Amish man sues to buy gun without photo ID in gun rights, religious freedom lawsuit

Lately, Americans have argued both about their right to bear arms and whether the free exercise of religion allows businesses and state officials to claim exemptions from requirements that conflict with their religious beliefs. It’s not everyday, however, that the two issues, guns and religion, wind up together in a single case.

In a suit that brings together the Second Amendment and the Religious Freedom Restoration Act (RFRA), an Amish man filed a federal lawsuit in Pennsylvania last week because he wants to buy a gun without the required photo ID – and because getting that photo ID would violate his religious beliefs.

Andrew Hertzler, according to the suit, is from Lancaster County, Pennsylvania, and is an “active and practicing” member of the community; his “parents, grandparents, and siblings are all active and practicing Amish”; and he “has a sincerely held religious belief that prevents him from knowingly and willingly having his photograph taken and stored.”

“The Amish faith prohibits an individual from having his/her photograph taken,” the suit read. “This belief stems from the Biblical passage Exodus 20:4, which mandates that ‘You shall not make unto thee any graven image, or any likeness of anything that is in heaven above, or that is in the earth beneath, or that is in the water under the earth,’ as well as the Christian belief in humility.”

But Hertzler’s humility caused a problem when, in June, he tried to buy a gun from a Pennsylvania dealer “using a non-photo, state-issued identification.” This wasn’t enough, according to the dealer – Hertzler was told he needed a picture ID.

So Hertzler took it up with his senator. Alas, though Republican Sen. Pat Toomey forwarded Hertzler’s response to the ATF, he could not help his constituent.

“As the enclosed response 1/8from the ATF3/8 states, Federal firearm laws require photo identification when purchasing a firearm,” Toomey wrote. “There are no exceptions to this federal requirement.”

Hertzler was caught in a Catch-22: To enjoy his rights under the Second Amendment, he would have to violate his faith – or vice-versa. It could not stand.

“Mr. Hertzler confronts Hobson’s choice: either forego his constitutional right to keep and bear arms in defense of himself and his home, or violate his religion,” the suit read. Yet: “The exercise of one Constitutional right cannot be contingent upon the violation or waiver of another.”
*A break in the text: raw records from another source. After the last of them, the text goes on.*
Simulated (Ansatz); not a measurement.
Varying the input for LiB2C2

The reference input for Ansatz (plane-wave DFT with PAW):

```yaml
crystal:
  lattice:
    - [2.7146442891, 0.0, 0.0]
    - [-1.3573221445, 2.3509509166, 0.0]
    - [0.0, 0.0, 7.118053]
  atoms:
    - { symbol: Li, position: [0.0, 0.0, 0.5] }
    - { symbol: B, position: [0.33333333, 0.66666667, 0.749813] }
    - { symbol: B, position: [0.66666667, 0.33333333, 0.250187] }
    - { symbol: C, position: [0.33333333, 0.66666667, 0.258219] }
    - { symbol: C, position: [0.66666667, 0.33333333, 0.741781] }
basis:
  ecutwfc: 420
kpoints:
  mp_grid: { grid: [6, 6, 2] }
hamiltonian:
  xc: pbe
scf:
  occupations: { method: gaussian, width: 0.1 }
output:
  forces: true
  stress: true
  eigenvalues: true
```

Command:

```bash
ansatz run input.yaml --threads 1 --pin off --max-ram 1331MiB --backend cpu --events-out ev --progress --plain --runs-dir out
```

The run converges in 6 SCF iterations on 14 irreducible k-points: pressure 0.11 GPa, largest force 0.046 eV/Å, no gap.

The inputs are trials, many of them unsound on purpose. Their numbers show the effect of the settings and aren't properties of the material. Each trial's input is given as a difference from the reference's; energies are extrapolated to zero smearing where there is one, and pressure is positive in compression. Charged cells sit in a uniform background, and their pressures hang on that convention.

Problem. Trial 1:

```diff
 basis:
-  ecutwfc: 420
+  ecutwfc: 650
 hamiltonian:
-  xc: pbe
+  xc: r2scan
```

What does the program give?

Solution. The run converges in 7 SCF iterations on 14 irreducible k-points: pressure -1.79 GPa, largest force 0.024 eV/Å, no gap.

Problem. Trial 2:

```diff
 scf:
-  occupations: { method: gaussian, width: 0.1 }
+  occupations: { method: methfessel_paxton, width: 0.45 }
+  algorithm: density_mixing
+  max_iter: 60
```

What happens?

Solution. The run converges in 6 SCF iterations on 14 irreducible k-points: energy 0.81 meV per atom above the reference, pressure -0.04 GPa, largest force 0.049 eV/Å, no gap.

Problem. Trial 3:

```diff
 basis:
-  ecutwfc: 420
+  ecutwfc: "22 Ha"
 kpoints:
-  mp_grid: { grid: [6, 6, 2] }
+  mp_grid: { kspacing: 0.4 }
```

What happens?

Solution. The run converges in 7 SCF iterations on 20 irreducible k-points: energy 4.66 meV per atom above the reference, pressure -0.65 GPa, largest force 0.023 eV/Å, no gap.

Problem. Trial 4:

“By knowingly and willingly sitting for a photograph, even for a state-issued identification document, Mr. Hertzler would be violating his religion by taking a graven image of himself,” the suit read. “Thus, Mr. Hertzler’s religious freedom has been substantially burdened – in order to exercise his fundamental right to possess a firearm for defense of himself and his home, the Government is requiring him to violate a major tenet of his sincerely held religious belief.”

It was just this outcome, Hertzler’s suit argued, that Congress sought to avoid by passing RFRA in 1993. And it is some states’ versions of this law that are at the center of the Kim Davis controversy over gay marriage in Kentucky, the Memories Pizza stand-off in Indiana, the bakery dust-up in Colorado, and other confrontations between people of faith refusing to provide services to same-sex couples.

The Amish have been fighting for religious exemptions for decades, losing some cases and winning some, most notably a 1972 landmark in which the Supreme Court held that they could exempt themselves from compulsory education laws on religious grounds. Whether Hertzler can prevail in his case will depend on whether a judge finds that his right to exercise his religion outweighs the government’s interest in requiring photo identification for the issuance of gun permits.

While the Supreme Court has not ruled on photo identification religious exemptions for such purposes as drivers’ licenses and voter ID, lower courts have generally “been willing to recognize photo identification as a compelling purpose” that outweighs religious claims, according to a Congressional Research Service study of the issue, provided the photo requirement is “applied uniformly and without exemption.”

Unlike in other recent cases, Hertzler wasn’t trying to marry another man – a right the Supreme Court only ruled on this past summer. He was trying to exercise a centuries-old constitutional right. And the path forward is not clear.

“At a time when there’s been such a loud clamor to ‘do something’ about guns – and ‘doing something’ always involves more restrictions – if the courts agree with Hertzler, it will ultimately amount to fewer restrictions,” columnist Gil Smart wrote at Lancaster Online. “Although I don’t think we have to worry too much about the Amish and gun crime – unless, maybe, they’re the victims.”

Hertzler is not the only Amish man who wants to pack heat, as stories about Amish in several states worried about photo IDs and their gun rights have shown.

“A lot of the Amish hunt and they usually use squirrel or rabbit rifles to bring some food back home,” Douglas County Sheriff Charlie McGrew said after a change in Illinois state law required Amish to have photo ID to buy guns in 2011. “Their big concern is this means they won’t be able to purchase guns or ammo.”